Cloudflare: 455 Mbps down / 73.1 Mbps up / Latency 13.0 ms / Jitter 2.26 ms / Server: Ashburn via IPv6.
Netflix (fast.com): 790 Mbps down / 950 Mbps up / Latency 8 ms unloaded, 12 ms loaded / Server: Ashburn via IPv6.
Ookla (speedtest.net): 928 Mbps down / 938 Mbps up / Ping 1 ms / Server: Raleigh via IPv4.
DSL Reports (http://www.dslreports.com/speedtest): 611 Mbps down / 929 Mbps up / ping 16-41ms / Servers: Houston, Dallas, Newcastle DE, Nashville TN, Dallas.
Location: Raleigh. Provider: AT&T fiber.
Test run using Safari, macOS 10.15.4, Thunderbolt Ethernet.
Edit: the small file sizes used for some of the tests seem to drag down the overall speed measurement quite a bit. It's biased against upload measurements too since there's download files sizes of 25MB and 100MB whereas upload tests only up to 10MB file size. But even there, something seems off. The upload measurements are much smaller for the same file sizes (e.g. 170 Mbps avg vs 7 Mbs average for a 10 kB file).

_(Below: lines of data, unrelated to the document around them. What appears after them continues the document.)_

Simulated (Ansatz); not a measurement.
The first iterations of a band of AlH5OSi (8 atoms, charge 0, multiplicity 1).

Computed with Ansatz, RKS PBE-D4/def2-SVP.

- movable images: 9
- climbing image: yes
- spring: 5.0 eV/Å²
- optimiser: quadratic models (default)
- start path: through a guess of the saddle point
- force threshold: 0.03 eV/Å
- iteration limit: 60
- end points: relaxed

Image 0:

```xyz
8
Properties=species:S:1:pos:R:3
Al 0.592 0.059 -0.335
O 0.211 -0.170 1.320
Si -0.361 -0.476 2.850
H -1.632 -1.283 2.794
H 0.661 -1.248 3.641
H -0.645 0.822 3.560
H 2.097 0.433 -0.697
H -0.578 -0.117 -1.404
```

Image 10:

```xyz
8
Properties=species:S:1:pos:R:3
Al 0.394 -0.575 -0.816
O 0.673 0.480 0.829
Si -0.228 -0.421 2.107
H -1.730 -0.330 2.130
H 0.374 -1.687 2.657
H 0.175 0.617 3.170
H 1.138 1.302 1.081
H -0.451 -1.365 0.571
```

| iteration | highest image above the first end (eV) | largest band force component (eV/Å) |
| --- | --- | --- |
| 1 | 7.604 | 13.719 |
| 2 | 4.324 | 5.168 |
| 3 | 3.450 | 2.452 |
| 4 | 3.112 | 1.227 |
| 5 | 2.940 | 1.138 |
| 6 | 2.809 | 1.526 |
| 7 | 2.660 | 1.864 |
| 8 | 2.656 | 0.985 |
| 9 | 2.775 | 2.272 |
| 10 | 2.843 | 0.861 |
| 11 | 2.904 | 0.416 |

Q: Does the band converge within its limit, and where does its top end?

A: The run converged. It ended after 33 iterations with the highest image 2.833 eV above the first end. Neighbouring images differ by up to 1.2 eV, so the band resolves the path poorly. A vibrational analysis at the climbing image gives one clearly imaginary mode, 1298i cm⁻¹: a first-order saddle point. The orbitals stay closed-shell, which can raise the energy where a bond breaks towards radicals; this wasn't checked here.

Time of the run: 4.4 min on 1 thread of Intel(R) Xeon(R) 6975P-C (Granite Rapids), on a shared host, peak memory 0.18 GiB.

I question this methodology. I care most about my 1Gps when I'm downloading the latest version of Xcode or some other huge file. I guess the smaller sizes are to better emulate downloading web pages, but in that case, the latency is probably what matters more. Even with 1Gps, when I'm out in CA, sites typically feel faster.
Edit 2:
speedtest.googlefiber.net: 800-900 Mbps down / 800-900 Mbps up (multiple tests to servers in Charlotte, Raleigh, Atlanta, seems to bounce around each time I reload the page).
Speedtest (Ookla) with server manually set to Windstream in Ashburn, VA: 886 Mbps down, 900 Mbps up. Confirmed that my router is measuring the same amount, so Ookla isn't just making up these numbers.
You might know this but in case others don't, seeing different speed test results to different services/servers is completely normal.
A lot of people forget or don't understand the "net" part of "internet". The internet isn't a monolithic service you connect to. When your ISP offers you "1Gbps" internet, they're not guaranteeing that whatever your activity, you will get 1Gbps, they're just giving you a 1Gbps connection to their network.
Their network will then interconnect with other networks. Depending on the specifics of those interconnections, you will see different performance characteristics depending on what you're doing.
For example my ISP peers with a particular network that hosts servers ~600km away that I exchange a ton of data with. I get 1Gbps when I use my ISP. However when I use a different local ISP that doesn't peer with the remote network, I see significantly reduced speeds, because the route taken to exchange data isn't optimal.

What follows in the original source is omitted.